Figure 1 Photo by Isaac Smith on Unsplash
It’s almost a joke these days: having new year’s resolutions.
But just because many others in society break the 1 January promises—often even before 1 February—it doesn’t mean you will. And it definitely shouldn’t keep you from making plans for the future.
Because that’s what these resolutions are all about: giving you a plan for the next 12 months.
Think of it this way: a business makes decisions that align with its values, to guarantee resources and time are spent in a manner that will help them reach company goals. In the same way, you can align choices with your new year’s resolutions, so you know you’re moving closer to the outcome you want in life.
And nowhere is this more important than the plans for your family. Let’s help you get it right for 2020.
How to Make New Year’s Resolutions
Firstly, are you keeping your long term goals in mind when you set up these short term ones for the next 12 months?
Also, don’t make plans in isolation. Imagine you plan to purchase a house, but your partner wants to go on a glamorous holiday. Your decisions are bound to frustrate each other and prevent everyone from reaching their goals. Rather get everyone’s input and devise a plan that incorporates everyone’s interests. If your spouse and kids agree with the plan, it will be easier for everyone to abide by it & support each other to reach the goals.
Now, to help you get started, consider these four important topics you need to think about before 2020 arrives.
4 Discussions All Families Should Have
Will Your Family Dynamics Change Any Time Soon?

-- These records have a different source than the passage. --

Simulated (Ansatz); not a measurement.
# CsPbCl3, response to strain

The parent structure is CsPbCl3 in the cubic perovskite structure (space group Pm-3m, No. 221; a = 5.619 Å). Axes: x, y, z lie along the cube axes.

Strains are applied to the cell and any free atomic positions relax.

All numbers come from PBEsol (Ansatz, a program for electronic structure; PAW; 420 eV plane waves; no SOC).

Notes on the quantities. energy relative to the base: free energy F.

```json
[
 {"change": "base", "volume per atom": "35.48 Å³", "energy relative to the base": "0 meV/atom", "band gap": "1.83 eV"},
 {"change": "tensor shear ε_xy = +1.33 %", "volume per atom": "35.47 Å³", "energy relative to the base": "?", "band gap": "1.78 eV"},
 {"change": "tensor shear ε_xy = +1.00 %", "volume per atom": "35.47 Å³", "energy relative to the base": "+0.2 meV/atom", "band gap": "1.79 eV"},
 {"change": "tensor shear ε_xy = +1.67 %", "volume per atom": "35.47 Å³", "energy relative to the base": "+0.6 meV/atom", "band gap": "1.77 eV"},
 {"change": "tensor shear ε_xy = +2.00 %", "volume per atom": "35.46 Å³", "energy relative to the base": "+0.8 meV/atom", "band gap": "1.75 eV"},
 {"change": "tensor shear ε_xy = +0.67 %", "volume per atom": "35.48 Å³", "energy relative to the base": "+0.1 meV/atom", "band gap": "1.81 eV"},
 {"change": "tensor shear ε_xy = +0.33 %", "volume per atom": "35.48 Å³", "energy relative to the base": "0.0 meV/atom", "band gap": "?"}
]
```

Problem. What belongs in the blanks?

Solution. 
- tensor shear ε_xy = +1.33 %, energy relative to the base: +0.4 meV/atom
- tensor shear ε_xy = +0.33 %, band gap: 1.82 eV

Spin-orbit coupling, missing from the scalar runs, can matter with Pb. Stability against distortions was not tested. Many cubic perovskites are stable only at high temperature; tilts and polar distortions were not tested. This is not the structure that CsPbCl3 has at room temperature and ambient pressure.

Many of you other choices in the next few months are determined by how big your family is. It’s important that couples discuss if and when they will have more children. You can’t assume the other party will want to get pregnant at the same time you want to. Discuss it & agree on a timeline so you can plan using contraception as and when necessary.
Of course, you can’t predict when exactly you’ll fall pregnant, but at least make the possibility of another child part of your planning. Prepare mentally and plan to budget for this immense change in your lifestyle.
What Have You Been Avoiding?
It’s easy to keep yourself busy in order to avoid difficult scenarios. But they won’t go away!
Perhaps you’re getting by by paying with your credit cards each month. Why? Because no one has the courage to face the realities of your monthly budget and start setting boundaries. If you don’t face this, sooner or later you’ll have too much debt to cope with.
Or perhaps you haven’t discussed the first item on our list above—family dynamics—because you’re unable to have children. Artificial insemination and IVF treatment in South Africa have brought many families the joy of having children. But the financial and emotional challenges seem too much to handle for many couples. This matter requires long term planning. And if you don’t face it now, you may regret it in the long run.
It’s time to start talking.
What do You Value?
Asking yourselves this question can open up discussions about many other important aspects of life. Here are examples of questions to ask when you list your values:
- Health: Should the family eat healthier?
- Family:Are you spending enough quality time together or should you plan more family activities?
- Relationships: Should you limit mobile use in the house so you can talk and build relationship with each other?
How Much Will You Save and What Will You Save for?
Money is one of the most common reasons marriages don’t work out. For example, one party may not like how much the other spends. Over time this can escalate into big arguments and if not resolved, divorce may ensue.
Much of this can be avoided by agreeing on the same goals and resolutions; for the next 12 months AND long term:
- How much money can you save each month? What percentage should you save and how much should you use to spoil yourselves?
- What will you use the saved money for?
- If someone finds something they really want, must they consult the other one before buying?
You may need to compromise to find a plan that suits everyone, but having tough, honest discussions now is better than ending up resenting each other in 12 months’ time.
There’s the possibility of having an amazing 12 months ahead of you. But it starts with planning. What will you discuss with your loved ones around the dinner table tonight?